On Wed, Aug 08, 2012 at 09:03:00AM +0200, Daniel Cegiełka wrote:
> > Maybe you could support -DFAST_CRYPT or the like.  It could enable
> > forced inlining and manual unrolls in crypt_blowfish.c.
> >
> > Alexander
> 
> This can be a very sensible solution.

Unless there's a really compelling reason to do so, I'd like to avoid
having multiple alternative versions of the same code in a codebase.
It makes it so there's more combinations you have to test to be sure
the code works and doesn't have regressions.

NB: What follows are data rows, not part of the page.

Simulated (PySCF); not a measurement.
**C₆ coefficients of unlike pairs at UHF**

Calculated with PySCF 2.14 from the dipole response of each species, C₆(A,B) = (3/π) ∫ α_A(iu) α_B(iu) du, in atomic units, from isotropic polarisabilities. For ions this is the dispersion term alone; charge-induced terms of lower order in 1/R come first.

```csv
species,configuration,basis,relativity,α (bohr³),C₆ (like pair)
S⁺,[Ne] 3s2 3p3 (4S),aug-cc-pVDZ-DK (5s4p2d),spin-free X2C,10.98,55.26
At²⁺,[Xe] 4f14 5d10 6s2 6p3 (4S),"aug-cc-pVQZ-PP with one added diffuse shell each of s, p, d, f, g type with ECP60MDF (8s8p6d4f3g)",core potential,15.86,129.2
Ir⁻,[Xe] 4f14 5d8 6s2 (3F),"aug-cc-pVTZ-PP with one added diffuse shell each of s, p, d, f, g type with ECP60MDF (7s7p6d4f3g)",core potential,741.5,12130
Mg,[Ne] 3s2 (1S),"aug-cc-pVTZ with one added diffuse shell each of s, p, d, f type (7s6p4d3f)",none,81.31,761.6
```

As it stands, the code I posted with the manual unrolling removed
performs _better_ than the manually unrolled code with gcc 4 on x86_64
when optimized for speed, and it's 33% smaller when optimized for
size.

As for being slower on gcc 3, there's already much more
performance-critical code that's significantly slower on musl+gcc3
than on glibc due to gcc3 badness, for example all of the
endianness-swapping functions (byteswap.h and htonl,etc. in netdb.h).
Really the only place where crypt performance is critical is in JtR,
and there you're using your own optimized code internal to JtR, right?
Even if crypt is half-speed on gcc3 without the manual unrolling, that
still only makes a 1-order-of-magnitude (base 2) difference to the
iterations you can use while keeping the same responsiveness/load,
i.e. not nearly enough to make or break somebody's ability to crack
your hashes. (In general, as long as you don't try to iterate this
principle, an attacker who can afford N time (or N cores) can also
afford 2*N time (or 2*N cores).)

Aside from my own feelings on the matter, I'm trying to consider the
impressions it makes on our user base. I've already taken some heat
for replacing the heap sort qsort code in musl with smoothsort,
despite it being a lot faster in a task where performance is generally
important, and the size difference was less than this crypt unrolling.
When someone frustrated with bloat sees hand-unrolled loops, their
first reaction is "eew, this code is bloated". My intent with
modernizing (and fixing the stack usage) of the old DES crypt code was
to save enough space that we could get the new algorithms (blowfish,
md5, sha) integrated without much (or even any, if possible) size
increase versus the old bad DES code. I think this makes a difference
for "selling" the idea of supporting all these algorithms to the
anti-bloat faction of musl's following.